Crazy idea: accept all patents (Score:5, Interesting)
Today in the US, patents are submitted to the USPTO, where they are researched and approved or rejected. If approved, they are presumed valid, unless/until someone else challenges it and requests a review.
The USPTO is overwhelmed and in no position to accurately judge the validity of every one of these patents.
So why try? why bother reviewing them upfront? The USPTO could accept all patent applications, catalog them, make them public, but do not endorse them as valid until proven otherwise.
When patent conflicts arise, as they do today, companies can ask the USPTO to rule on the existing patents. At that time, all parties have a chance to supply relevant evidence to the USPTO about the patent's validity or invalidity.
The plus side is that the USPTO stops pretending it can deal with all this work effectively. It only spends effort on patents that companies think are worth fighting over (and before litigation).
The downside is that companies must publicly submit information about their patentable ideas without a guarantee that they will receive a patent. But, that is a healthy incentive to avoid spurious patents, which is missing today.
What do you guys think?
Actually (Score:5, Interesting)
One could also argue that there is no need for this type of patent, there have always been innovative accounting methods, financial instruments or services, even without the protection a patent affords. However, teh counter agruments were that due to rising costs, it becomes increasingly harder to create this innovative ideas and processes. Further, one could say that those that create these processes work just as hard as those who create physical technology. Why discriminate solely on the basis of subject matter.
Again, another counter argument can be made. When determining 'the cost' to business, what does cost actually mean. Is it more costly to a single business, when there idea is not patentable? Is it more costly to business as a whole, where they are excluded from using a patented method?
Really, IMHO, there are no definite answers. But I just wanted to inject some of the thoughts which go into this type of patent.
For more info, see: Patent Law and Policy: Cases & Materials, Second Edition by Robert Patrick Merges
Re:Who wrote it? (Score:1, Interesting)
I suppose that works if you are a young writer and you back up your statements with facts (as opposed to ethos), but this article doesn't even contain facts. Its some vague suggestions and a lot of fluff. I could have written it right here and now, off the top of my head, without any research. Really, a peace of crap article that happened to have the words "Patent" and "Reform" in the title, ensuring its posting on the front page of /..
I believe the Economist politically has a similar readership demographic to ./ as well.
would this fix the bulk of the problem? (Score:4, Interesting)
Basically, keep things as is, but limit the patent term to,say, 5 years. After that patent owner can extend it to the full 17 year term but make the extension EXPENSIVE (say, 40K per patent).. Basically, the idea is that 5-7 years of goverment protection should be enough to prove/disprove commercial viability of almost anything...And if idea is commercially viable, then 40K is not that much money, and if a patent is not viable, even IBM is unlikely to pay 40K for a useless piece of paper...

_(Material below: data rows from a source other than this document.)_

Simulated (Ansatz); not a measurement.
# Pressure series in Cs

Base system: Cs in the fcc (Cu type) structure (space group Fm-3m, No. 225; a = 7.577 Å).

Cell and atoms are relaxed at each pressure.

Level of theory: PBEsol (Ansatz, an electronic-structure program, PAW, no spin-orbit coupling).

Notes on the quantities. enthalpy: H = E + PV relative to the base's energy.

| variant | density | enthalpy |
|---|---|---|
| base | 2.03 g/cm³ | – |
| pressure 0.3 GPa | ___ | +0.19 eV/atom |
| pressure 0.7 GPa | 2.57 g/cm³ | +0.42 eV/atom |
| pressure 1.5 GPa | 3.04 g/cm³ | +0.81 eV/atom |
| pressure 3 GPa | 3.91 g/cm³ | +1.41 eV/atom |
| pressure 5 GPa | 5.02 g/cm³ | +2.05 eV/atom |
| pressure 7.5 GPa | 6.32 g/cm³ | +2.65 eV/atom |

Of course, an (intended) side effect is that most companies will stop filing valueless patents.
(as 5 years is too short a term to bother and full term is too expensive)...The problem of submarine patents would simply go away...
Re:Patent bubble will lead to burst (Score:2, Interesting)
Maybe... but how would it burst? A small company may need a patent to get VC fundend, then they get bought by one of these patent portfolio companies that sue the small companies competitors who can't afford to fight in court. Sounds to me, the only way to change that is to change the laws, there is no economics in it that will make things like this go away.
Also, the EU will probably adapt the US patent system. So the mess in the US will probably transfer to Europe and I can't see any reason why any bubble would burst there either (we already got messy patent litigations over here too).
Re:Patent bubble will lead to burst (Score:5, Interesting)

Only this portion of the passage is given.